Studies, successful pioneers confirm positive powers of homegrown products

November 20, 2008 | By Patty Cantrell
Great Lakes Bulletin News Service

 
MLUI
  The Michigan Asparagus Advisory Board published a recipe book as part of a state campaign to expand local markets for fresh, Michigan-grown asparagus.
Part Two of a six-part series

The growing quest by consumers for tasty, healthy food produced by people they could actually go visit is opening doors for local farms and food businesses, and their communities.

But actually moving through those doors into a successful, regional food economy is quite another thing. It requires helping farms interested in “going local” start up or transition to new, sometimes drastically different business models. It requires more storage, packing, distribution and other services needed to move food around at a regional scale.

That’s what Rick Schnieders, chief executive officer of SYSCO International, is trying to figure out. The driving force, he says, is that the market is moving toward foods that provide “romance, memory, and trust” versus foods that are “fast, convenient, and cheap.”

Denis Jennisch, regional produce manager in SYSCO’s Grand Rapids office, is one who has been tasked with sourcing more products from nearby farms, which offer more “romance, memory, and trust” than anonymous, distant suppliers. He’s even received some money from headquarters to help farms find cooling and other equipment they might need to scale up for SYSCO.

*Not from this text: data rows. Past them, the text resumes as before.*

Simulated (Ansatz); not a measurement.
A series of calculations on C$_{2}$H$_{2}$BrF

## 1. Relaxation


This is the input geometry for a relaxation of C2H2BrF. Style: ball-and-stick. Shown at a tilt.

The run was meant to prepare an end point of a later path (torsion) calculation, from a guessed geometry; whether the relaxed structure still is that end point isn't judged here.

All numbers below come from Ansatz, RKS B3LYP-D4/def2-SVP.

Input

“The Grand Rapids and Kansas City offices are the two regions working on it and learning from each other,” Mr. Jennisch said. “Eventually the program will go to all of SYSCO.”

Meanwhile, other distribution companies and all sizes of farms are working on their end of that new trend. As they do, they could learn well from the success of Michigan’s asparagus farmers, who recently diversified into “local fresh” markets.

Fresh Success
In 2002, Michigan’s asparagus growers, centered in west Michigan’s Oceana County, were swamped by a flood of imports from Peru that severely depressed the prices they were getting from processors. A small group of growers, acting on the fact that health-conscious consumers were eating more fresh asparagus than canned, made a determined effort to redirect their asparagus to fresh markets.

As part of that strategy, they took advantage of the Michigan Department of Agriculture’s brand-new Select Michigan marketing campaign, which helps local growers break into Michigan’s grocery markets.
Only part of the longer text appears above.